The International Convention on the Elimination of All Forms of Racial Discrimination (ICERD) was adopted by the UN General Assembly on 21 December 1965 and entered into force on 4 January 1969. It was one of the first core UN human rights treaties, predating the ICCPR and ICESCR, and emerged out of decolonisation-era concerns about apartheid, antisemitism, and the legacies of colonial racial hierarchies.

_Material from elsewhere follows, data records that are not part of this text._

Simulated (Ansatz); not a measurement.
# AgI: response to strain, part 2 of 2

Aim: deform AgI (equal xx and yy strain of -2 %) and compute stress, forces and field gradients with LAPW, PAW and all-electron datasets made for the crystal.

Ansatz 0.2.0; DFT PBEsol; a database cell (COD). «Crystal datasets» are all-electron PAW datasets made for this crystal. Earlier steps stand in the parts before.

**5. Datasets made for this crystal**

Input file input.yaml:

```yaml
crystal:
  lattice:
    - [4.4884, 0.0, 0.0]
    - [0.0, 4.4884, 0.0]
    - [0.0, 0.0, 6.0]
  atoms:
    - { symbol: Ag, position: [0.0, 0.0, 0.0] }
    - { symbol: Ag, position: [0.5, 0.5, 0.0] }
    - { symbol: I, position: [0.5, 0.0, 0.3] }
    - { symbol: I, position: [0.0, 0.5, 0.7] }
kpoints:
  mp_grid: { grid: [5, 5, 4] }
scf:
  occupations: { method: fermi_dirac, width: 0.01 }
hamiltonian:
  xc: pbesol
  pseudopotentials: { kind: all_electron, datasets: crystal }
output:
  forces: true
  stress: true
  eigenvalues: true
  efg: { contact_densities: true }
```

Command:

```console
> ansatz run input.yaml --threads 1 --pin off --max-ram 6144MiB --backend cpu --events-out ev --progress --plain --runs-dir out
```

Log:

ICERD defines racial discrimination in Article 1 as any distinction, exclusion, restriction, or preference based on race, colour, descent, or national or ethnic origin that impairs the equal enjoyment of human rights. States parties commit to:
- not engaging in racial discrimination through public authorities;
- prohibiting and bringing to an end racial discrimination by any persons or organisations (Article 2);
- condemning apartheid and racial segregation (Article 3);
- criminalising racist propaganda and organisations that promote racial hatred (Article 4);
- guaranteeing equal enjoyment of civil, political, economic, social, and cultural rights (Article 5);
- providing effective remedies (Article 6) and promoting education against prejudice (Article 7).
Implementation is monitored by the Committee on the Elimination of Racial Discrimination (CERD), the first treaty body established under a UN human rights instrument. CERD reviews periodic state reports, issues general recommendations, considers inter-state complaints, and — for states that accept the Article 14 procedure — individual communications. It also operates an early warning and urgent action procedure used in situations of escalating ethnic tension.
The Convention has near-universal ratification, though several states have entered reservations, particularly to Article 4 on hate speech (citing free expression) and Article 22 on referral of disputes to the International Court of Justice. Article 22 has been invoked in ICJ cases including Georgia v. Russia (2008) and Qatar v. UAE (2018), and Ukraine v. Russia (2017), making ICERD one of the more litigated human rights treaties at the World Court.
Example
In 2021, the ICJ ruled it had jurisdiction under ICERD Article 22 to hear Qatar's case against the United Arab Emirates over measures taken during the 2017 Gulf diplomatic crisis, though it later found the measures fell outside ICERD's scope.
Frequently asked questions
It was adopted on 21 December 1965 and entered into force on 4 January 1969, making it the earliest of the core UN human rights treaties.